The offensive Offensive LVP was: Nah. Let's take a week off from negativity and see how things go in Stillwater. 

The Defensive MVP was: Will Muschamp. The defense was once again dominant, as both Will Muschamp and his players are making it look easy in year two through the conference. There were a couple issues defending receiver screens and a series of poor linebacking play that got Rod Muckelroy sidelined for some coaching, but Missouri was mostly suffocated all night long.

Muschamp gets the official nod tonight in recognition of the utter beauty of his preparation and scheming. The Texas defense was more than ready for everything Missouri wanted to do, and the way Muschamp deftly took it all away it often looked like we knew before the snap which play the Tigers were going to run. There were great rush blitzes, smart zones, consistently correct alignments -- the whole works.

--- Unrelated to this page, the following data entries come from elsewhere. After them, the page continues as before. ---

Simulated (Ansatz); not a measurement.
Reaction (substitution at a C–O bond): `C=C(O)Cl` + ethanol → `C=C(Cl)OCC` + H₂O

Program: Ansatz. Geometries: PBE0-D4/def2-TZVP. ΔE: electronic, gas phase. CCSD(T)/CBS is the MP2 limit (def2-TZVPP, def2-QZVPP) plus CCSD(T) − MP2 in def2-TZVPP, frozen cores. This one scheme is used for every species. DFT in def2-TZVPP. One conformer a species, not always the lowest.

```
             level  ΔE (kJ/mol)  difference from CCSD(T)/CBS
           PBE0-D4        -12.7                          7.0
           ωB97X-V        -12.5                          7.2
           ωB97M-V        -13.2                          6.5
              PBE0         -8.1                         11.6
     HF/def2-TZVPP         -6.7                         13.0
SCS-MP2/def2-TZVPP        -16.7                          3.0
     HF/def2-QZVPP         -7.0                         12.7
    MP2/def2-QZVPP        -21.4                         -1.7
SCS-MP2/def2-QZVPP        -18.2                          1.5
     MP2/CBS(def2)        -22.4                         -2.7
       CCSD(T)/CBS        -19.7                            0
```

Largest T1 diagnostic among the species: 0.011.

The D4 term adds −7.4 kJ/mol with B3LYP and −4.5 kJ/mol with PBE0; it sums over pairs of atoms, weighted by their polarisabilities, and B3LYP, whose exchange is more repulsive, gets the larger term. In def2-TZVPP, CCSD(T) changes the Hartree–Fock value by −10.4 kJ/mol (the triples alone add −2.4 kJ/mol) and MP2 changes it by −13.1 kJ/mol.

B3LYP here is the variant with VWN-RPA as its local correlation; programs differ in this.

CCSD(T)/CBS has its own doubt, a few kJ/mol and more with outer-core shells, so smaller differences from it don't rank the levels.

The offensive Defensive LVP was: The Linebackers. In the first half, Muck was taking himself out of position with undisciplined over-aggression, while Keenan was tardy on several coverage assignments. At one point, Muschamp pulled Muckelroy out of the game for Dustin Earnest and, I assume, chewed his ass out. He was fine the rest of the game. I have nothing at all negative else to say. Even the much-maligned Deon Beasley has grabbed his lunch pail, donned a blue collar, and is earning playing time. Love it.

Oklahoma State Fear Factor: 10 out of 10. (5) is the baseline. +5 for this is that game with a big red circle around it.

Heading into next week I feel: Anxious. I'm exhausted from travel and don't have any energy left to write more about OSU right now, but suffice it to say that it increasingly looks like the regular season comes down to Saturday night. I won't rest easy until Texas leaves Stillwater.